A Kingdom of Abundance



By Charles Fillmore.

There is a kingdom of abundance of all things, and it may be found by those who seek it and are willing to comply with its laws.

Jesus said that it is hard for a rich man to enter into the kingdom of heaven. This does not mean that it is hard because of his wealth, for the poor man gets in no faster and no easier. It is not money but the thoughts men hold about money, its source, its ownership, and its use, that keep them out of the kingdom.

Men’s thoughts about money are like their thoughts about all possessions; they believe that things coming out of the earth are theirs to claim and control as individual property, and may be hoarded away and depended on, regardless of how much other men may be in need of them. The same belief is prevalent among both rich and poor, and even if the two classes were suddenly to change places, the inequalities of wealth would not be remedied. Only a fundamental change in the thoughts of wealth could do that.
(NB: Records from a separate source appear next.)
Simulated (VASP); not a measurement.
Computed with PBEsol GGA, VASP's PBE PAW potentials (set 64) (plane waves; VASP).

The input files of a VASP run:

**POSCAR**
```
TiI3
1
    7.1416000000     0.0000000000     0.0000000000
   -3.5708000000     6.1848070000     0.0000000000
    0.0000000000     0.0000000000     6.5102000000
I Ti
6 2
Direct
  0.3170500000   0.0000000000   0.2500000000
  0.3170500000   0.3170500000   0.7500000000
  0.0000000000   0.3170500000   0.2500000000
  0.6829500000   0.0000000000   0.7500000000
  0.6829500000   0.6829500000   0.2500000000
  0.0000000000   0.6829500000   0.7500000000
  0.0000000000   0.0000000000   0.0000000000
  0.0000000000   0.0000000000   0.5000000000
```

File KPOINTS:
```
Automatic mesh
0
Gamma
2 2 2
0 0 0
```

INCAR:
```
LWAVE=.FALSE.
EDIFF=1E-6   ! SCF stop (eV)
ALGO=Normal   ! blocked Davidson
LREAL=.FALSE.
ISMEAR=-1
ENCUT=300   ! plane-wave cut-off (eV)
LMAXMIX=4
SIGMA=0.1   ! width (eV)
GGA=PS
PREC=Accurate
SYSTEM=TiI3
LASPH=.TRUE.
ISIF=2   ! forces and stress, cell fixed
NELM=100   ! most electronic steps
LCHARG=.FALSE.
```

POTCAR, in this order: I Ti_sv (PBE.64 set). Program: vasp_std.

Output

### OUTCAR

Before there is any fundamental social or economic change men must begin to understand their relationship to God and to one another as common heirs to the universal resource that is sufficient for all. They must give up some of their erroneous ideas about their “rights.” They must learn that they cannot possess and lock up that which belongs to God without themselves suffering the effects of that sequestration. The poor man is not the greatest sufferer in this concentration of wealth, for he has not concentrated his faith in material things and chained his soul to them. Those who are rich in the things of this world are by their dependence on those things binding themselves to material things and are in material darkness.

Every thought of personal possession must be dropped out of mind before men can come into the realization of the invisible supply. They cannot possess money, houses, or land selfishly, because they cannot possess the universal ideas for which these symbols stand. No man can possess any idea as his own permanently. He may possess its material symbol for a little time on the plane of phenomena, but it is such riches that “moth and rust consume, and where thieves break through and steal.”

Men possess as valuables their education, trade, ability, or intellectual talent. Ministers of the gospel possess scholarship or eloquence, and take pride in these spiritual possessions. Yet even these are burdens that must be unloaded before they may enter the kingdom of the heavens. The saint who is puffed up with his saintly goodness must unload his vanity before he gets in. Whoever is ambitious to do good, to excel his fellow men in righteousness, must lose his ambition and desire before he beholds the face of the all-providing Father.

The realm of causes may be compared to steam in a glass boiler. If the glass is clear one may look right at it and see nothing at all. Yet when an escape valve is touched the steam rushes out, condenses and becomes visible. But in this process, it has also lost its power. Substance exists in a realm of ideas and is powerful when handled by one who is familiar with its characteristics. The ignorant open the valves of the mind and let ideas flow out into a realm with which they have nothing in common. The powerful ideas of substance are condensed into thoughts of time and space, which ignorance conceives as being necessary to their fruition. Thus their power is lost, and a weary round of seedtime and harvest is inaugurated to fulfill the demands of the world.

It is the mind that believes in personal possessions that limits the full idea. God’s world is a world of results that sequentially follow demands. It is in this kingdom that man finds his true home. Labor has ceased for him who has found this inner kingdom. Divine supply is brought forth without laborious struggle: to desire is to have fulfillment.

We must have in our finances a consciousness of the permanency of the omnipresent substance as it abides in us. Some wealthy families succeed in holding their wealth while others dissipate it in one generation because they do not have the consciousness of abiding substance. For many of us there is either a feast or a famine in the matter of money and we need the abiding consciousness. There is no reason why we should not have a continuous even flow of substance both in income and outgo. If we have freely received, we must also freely give and keep substance going, confident in our understanding that our supply is unlimited and that it is always right at hand in the omnipresent Mind of God.